Sometomes an “internet Firewall” application can slow download speeds substantially while they block and scan every last byte coming through. I don’t know of recent ones, however, that would put that much of a load on the computer.
Check the driver settings sometimes you can set it to Auto, sometimes Auto makes it go slower then if you actually put in 54gbs. Also if the router is set to be B & G signals, sometimes a B device can slow down all other traffic, I would set it to G only unless you need B.
Also flash it with DD-WRT if it is compatible, with that you can set QoS (Quality of Service) which can make a certain computer always get more bandwidth than the others, or even a particular service such as a P2P program or a game. Check the logs for packet collisons, the router may not even be set up properly. DD-WRT also lets you change the frame burst interval as well as signal strength.
And of course check out all apps running on both machines
Malware Adbytes worked great. Found 68 messed up registry files. She was flabbergasted as to how Norton missed that. I may just get her to uninstall it yet!

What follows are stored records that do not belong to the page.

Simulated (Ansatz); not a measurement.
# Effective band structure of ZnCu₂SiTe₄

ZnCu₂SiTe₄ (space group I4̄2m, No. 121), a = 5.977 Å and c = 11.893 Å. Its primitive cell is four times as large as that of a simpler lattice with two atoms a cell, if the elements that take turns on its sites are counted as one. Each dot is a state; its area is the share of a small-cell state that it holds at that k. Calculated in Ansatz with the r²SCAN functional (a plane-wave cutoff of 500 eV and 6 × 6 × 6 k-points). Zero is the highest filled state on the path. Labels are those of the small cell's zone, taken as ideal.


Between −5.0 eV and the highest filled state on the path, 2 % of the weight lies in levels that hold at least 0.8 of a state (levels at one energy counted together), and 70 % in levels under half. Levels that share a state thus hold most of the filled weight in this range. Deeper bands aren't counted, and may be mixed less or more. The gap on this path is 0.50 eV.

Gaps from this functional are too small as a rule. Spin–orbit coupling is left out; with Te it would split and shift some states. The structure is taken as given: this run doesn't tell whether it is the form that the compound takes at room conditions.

I’d check the “Link Speed & Duplex” setting on her Ethernet Card (right-click via Device Manager, Advanced tab). Our IT support desk finds users all the time who have somehow changed it from the preferred “Auto Detect” to a slower speed.
Go under the network properties in control panel and check the link speed and duplex. If it is set to auto-negotiate you may want to try just hard coding it to 100 full duplex.